We believe that wine should be a reflective magnification of the grape.
We follow traditional winemaking practice, yet recognize that taste in wine changes over time.
We constantly evaluate new methods and ideas, knowing that new generations will find new traditions.
Modern methods of winemaking give us the ability to make cleaner wine with less chemical manipulation, while ancient methods are being revived to produce young, exciting, and sustainable wines, full of wildness and living yeast.
With a world of wine grapes and winemakers to learn from, the search for something new and interesting need never end.
Despite its delicate, fragile beauty, the Green Lacewing is the warrior of the vineyard – a guardian of wine grapes. Though tiny, their larvae feed ferociously on a host of insects harmful to grapes and other plants. The Lacewing allows us to grow grapes with much less intervention.

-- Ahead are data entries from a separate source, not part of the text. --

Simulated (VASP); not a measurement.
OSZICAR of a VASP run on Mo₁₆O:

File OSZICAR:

Leonard and Beth met in 1988 while Leonard was on leave from the Army and married the next year.
Ten years later, on a cross continent trek from Fort Irwin, California to Oromocto, New Brunswick, they dropped into a garagiste winery near Niagara Falls. By now they were no strangers to tasting rooms, but this was their first glimpse behind the scenes of a tiny working winery. Coming out of that tour, a light bulb went on for Leonard and Beth: “We could do this!”
The next military assignment saw Leonard and Beth in Wisconsin, opening a road atlas to the Washington State page and running their fingers on a line between both sets of parents – one in north-central Washington, the other in north Idaho. In 2003, the Laws purchased 40 acres of land and plans were laid to develop a vineyard on Fool’s Prairie – the name given to the valley floor the vineyard overlooks in the Colville River Valley, north of Spokane.
More years, raising kids, wrapping up a military career and suddenly it’s 2016! Leonard retired from the Army after one last assignment (in Italy) and came back to Washington to enroll in Walla Walla Community College’s prestigious Enology and Viticulture program. Two years later things got busy as Leonard graduated and Fool’s Prairie Vineyard was born with the planting of the first two acres of cold-hardy vines typically used for sparkling wines.
With Beth getting tired of just following Leonard’s directions in the vineyard and Leonard’s getting tired of Beth constantly asking, “Why are we doing this like this instead of like that?”, she enrolled in the same WWCC Enology and Viticulture program in 2019 from which Leonard had graduated.
Intially she focused on vineyard education, but in 2021 graduated with the same degree as Leonard AND one-upped him by also getting her Associate Degree in Accounting and Bookkeeping.
Developing Fool’s Prairie Vineyard is challenging!
Just north of 48 degrees latitude and at an altitude of 2000 feet things can get very cold, very quickly. That, in turn, can damage the vines very quickly. It’s not ideal for vineyard owners who live and work four hours away under the best of driving conditions! With these challenges, we are adapting and trying new things.
We expected a small crop in 2021, but the combination of a late freeze followed almost immediately by a heat wave did set us back a bit. As always, next year brings new hope.
Fool’s Prairie was never intended to be our only source of fruit. It has a specific purpose: to supply the grapes needed for a sparkling wine in our future. Currently, we source fruit for Lacewing from several of the outstanding Walla Walla Valley and Columbia Valley vineyards. We have relationships with growers who we value, and they trust us to make wine that will be a credit to their fruit.
What an honor!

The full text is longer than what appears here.